Thursday, September 06, 2018

it's the NYT, so proceed with caution, but...

From here:

President Trump is facing a test to his presidency unlike any faced by a modern American leader.

It’s not just that the special counsel looms large. Or that the country is bitterly divided over Mr. Trump’s leadership. Or even that his party might well lose the House to an opposition hellbent on his downfall.

The dilemma — which he does not fully grasp — is that many of the senior officials in his own administration are working diligently from within to frustrate parts of his agenda and his worst inclinations.

I would know. I am one of them.

To be clear, ours is not the popular “resistance” of the left. We want the administration to succeed and think that many of its policies have already made America safer and more prosperous.

But we believe our first duty is to this country, and the president continues to act in a manner that is detrimental to the health of our republic.
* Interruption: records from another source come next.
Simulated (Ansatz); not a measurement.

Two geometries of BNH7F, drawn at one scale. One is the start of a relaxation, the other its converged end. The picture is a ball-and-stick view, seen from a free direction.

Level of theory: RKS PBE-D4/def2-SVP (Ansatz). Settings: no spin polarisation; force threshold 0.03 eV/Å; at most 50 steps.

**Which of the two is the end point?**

That is why many Trump appointees have vowed to do what we can to preserve our democratic institutions while thwarting Mr. Trump’s more misguided impulses until he is out of office.

As with all things news-related, we have to ask: how much of this is real, and how much is bullshit? (A related question might be: how much of this is even surprising?) Does it make sense for a person with a nefarious agenda to out him- or herself in this manner? What would be the point? Well... I've heard Trump's seemingly erratic behavior described as "psy-ops" by some. If so, then maybe Trump can psy-ops his way to sussing out these moles and hanging them out to dry in public, for all to see.

Regarding that "might well lose the House" barb, which is a reference to the so-called "blue wave" that Democrats are fervently hoping for: alt-media sources seem to think that, at worst, the Democrats might swing the House of Representatives slightly over to blue; that said, the Senate will remain defiantly red, and Republicans might even pick up a few extra seats in the Senate. In terms of impeachment, it's the Senate that matters because it's the Senate that functions as the jury during impeachment proceedings. So let a blue-tinged House kick and scream all it wants: if there are impeachment proceedings, the House decides nothing (it merely passes articles of impeachment, i.e., it presents the accusation[s], after which the accused has been officially impeached), and the president's fate will be in the hands of a mostly sympathetic Senate, whose duty is to put the impeached on trial. It also won't help the Democrats' cause if they appear obstructionist (as they already are) for the rest of Trump's term. This will blow back on them if and when Trump wins a second term: a new midterm election will do much to erode the House's blue and turn it back to red when an angry public decides it's had enough obstructionism from the Dems.

If you take the time to read the rest of the above-quoted piece, which is relatively short, you'll see fairly quickly that it's written from a rather specific perspective, one not at all espoused by the figures in the alt-media to whom I listen. The writer of the article arrogantly ascribes to him- or herself (and to like-minded individuals hidden in the administration) a level of maturity and vision that, according to him/her, Trump does not possess. With unselfsconscious hubris, the writer assures us that "Americans should know that there are adults in the room." To me, this person's objection really comes down to a clash in style: Trump is from the business world, where CEOs often act autocratically and erratically as they engage in their A/B testing; the man is not a creature of the Washington, DC swamp, and make no mistake: this is a pro-swamp article. "If only Trump did things the way they've been done for decades," is what the writer is actually saying. Well, too bad: like it or not, Donald Trump is the president, and he's decided to upend the chessboard, so the "quiet resistance" had better spend less time undermining him and more time acting constructively.

ADDENDUM: replies to "the anonymous White House coward" who wrote the above-quoted editorial can be found here. Of particular note is Glenn Greenwald's scathing tweet:

The irony in the op-ed from the NYT's anonymous WH coward is glaring and massive: s/he accuses Trump of being "anti-democratic" while boasting of membership in an unelected cabal that covertly imposes [its] own ideology with zero democratic accountability, mandate[,] or transparency[.]

ADDENDUM 2: Gender Guesser overwhelmingly thinks the writer is male based on the above sample from the editorial. The site also claims the text's word count is too small for the algorithm to get a good handle, but the stats that the site spat out show a strong preference (about 70/30) for male.